0

changed the code with the Gaussian args considering Sam Masons comment. The results are still wrong, since I know from QQ-plots the data is probably a decent Gaussian. I will try to post my updated code and attach the data file too. Perhaps it's obvious but I don't see how the KS-test gets it so wrong (or I). The .csv datafile can be found here: https://ln5.sync.com/dl/658503c20/5fek5x39-y8aqbkfu-tqptym98-nz75wikq

import pandas as pd
import numpy as np
alpha = 0.05
df = pd.read_csv("Z079_test_mc.csv")
columns = df.columns
with open('matrix.txt', 'a') as f:
    for col in columns:
        print ([col])
        a, b = stats.kstest(df[[col]].dropna().values, stats.norm.cdf, args=(np.mean(df[col]),np.std(df[col])))
        print('Statistics', a, 'p-value', b)
        if b < alpha:
            print('The null hypothesis can be rejected' + '\n')
            f.write(str(col) + ',' + 'Kolmogorov Smirnov' + '\n' + \
                '        ' + ',' + str(a) + ',' + str(b) + 'The null hypothesis can be rejected' + '\n')
        else:
            print('The null hypothesis cannot be rejected')
            f.write(str(col) + ',' + 'Kolmogorov Smirnov' + '\n' + \
                '        ' + ',' + str(a) + ',' + str(b) + 'The null hypothesis cannot be rejected' + '\n')
  • Your problem is not reproducible, since you’ve only given one line of data. I don’t use scipy myself, but looking at the documentation it appears the parameters for `norm` are `loc` and `scale` (mean and std deviation), but you’re supplying `min` and `max` of the data. What happens if you drop `args`, which is optional? – pjs Aug 11 '22 at 16:19
  • Hi, dropping args results in the test function only returning "Test statistic=1.0" and "p-value = 0.0", so I started to use args (not correctly as I am aware now). But the new results are also not productive. See my edited OP. – NotAnotherName Aug 12 '22 at 20:04
  • I downloaded your CSV file and loaded it into a professional stats package (JMP). None of your three columns look remotely close to normal with histograms or with distribution fitting options. You should accept the KS results you're getting. – pjs Aug 12 '22 at 20:33
  • Try looking at q-q-plots. The data points lie pretty close on the respective (Z-mu/sigma) lines. On the other hand, Anderson Darling test confirmed a Gaussian. I really don't know why Kolmogorov is so different. Since I have to confirm the Gaussian for work stuff, it's quite a mess for me. Is there a trial version of JMP? If it's for professional use, I have to try to trust this program package and take the result for granted then (no Gaussian). – NotAnotherName Aug 13 '22 at 09:26

2 Answers2

0

The parameters for a Gaussian distribution in SciPy are the location and scale. In stats speak these are mu and sigma. Hence passing the min and max as args is breaking things.

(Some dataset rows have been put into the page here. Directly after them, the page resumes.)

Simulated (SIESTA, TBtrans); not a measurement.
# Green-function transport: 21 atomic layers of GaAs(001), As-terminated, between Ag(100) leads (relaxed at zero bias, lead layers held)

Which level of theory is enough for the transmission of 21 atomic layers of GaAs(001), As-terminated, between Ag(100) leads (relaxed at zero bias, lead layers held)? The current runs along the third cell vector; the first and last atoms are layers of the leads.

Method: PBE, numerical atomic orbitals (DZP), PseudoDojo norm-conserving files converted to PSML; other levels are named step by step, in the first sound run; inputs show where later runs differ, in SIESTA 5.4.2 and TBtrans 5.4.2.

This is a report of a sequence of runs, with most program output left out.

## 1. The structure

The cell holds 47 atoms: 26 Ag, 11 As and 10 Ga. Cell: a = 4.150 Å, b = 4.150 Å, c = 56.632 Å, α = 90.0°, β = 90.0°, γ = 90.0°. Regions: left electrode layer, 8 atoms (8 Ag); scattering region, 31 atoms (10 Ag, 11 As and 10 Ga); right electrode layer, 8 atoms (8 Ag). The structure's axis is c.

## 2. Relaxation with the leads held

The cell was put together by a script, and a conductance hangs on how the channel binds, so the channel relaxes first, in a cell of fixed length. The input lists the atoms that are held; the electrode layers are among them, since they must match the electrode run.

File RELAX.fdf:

Probably easiest is just to use args=stats.norm.fit(values), or you could do it manually via args=(np.mean(values), np.std(values)). As a more complete example:

import numpy as np
import scipy.stats as sps

# generate some values from something almost Gaussian
#   1 = Cauchy, +Inf = Gaussian
values = 1e9 + np.random.standard_t(10, size=1000) * 1e9

# perform test
sps.kstest(values, 'norm', sps.norm.fit(values))

or

# parameterize distribution
dist = sps.norm(*sps.norm.fit(values))

# perform test
sps.kstest(values, dist.cdf)
Sam Mason
  • 15,216
  • 1
  • 41
  • 60
  • Hey, thanks, I was thinking of the args as clarifying which range the Kolmogorov test has to use, but obvioulsy as you said it's for the Gaussian. I think it works better now, but the values suggest I don't have a Gaussian (Test stats nearly one and p-value zero) sample data which is most definitely the wrong conclusion. I will try to change my post and include everything also the data. – NotAnotherName Aug 12 '22 at 12:18
0

I don't know what's going on with Python's KS test aside from your initial use of min/max rather than location/scale as arguments. A quick web review seemed to indicate that Shapiro-Wilk test is preferred over KS for sample sizes < 50, which you have.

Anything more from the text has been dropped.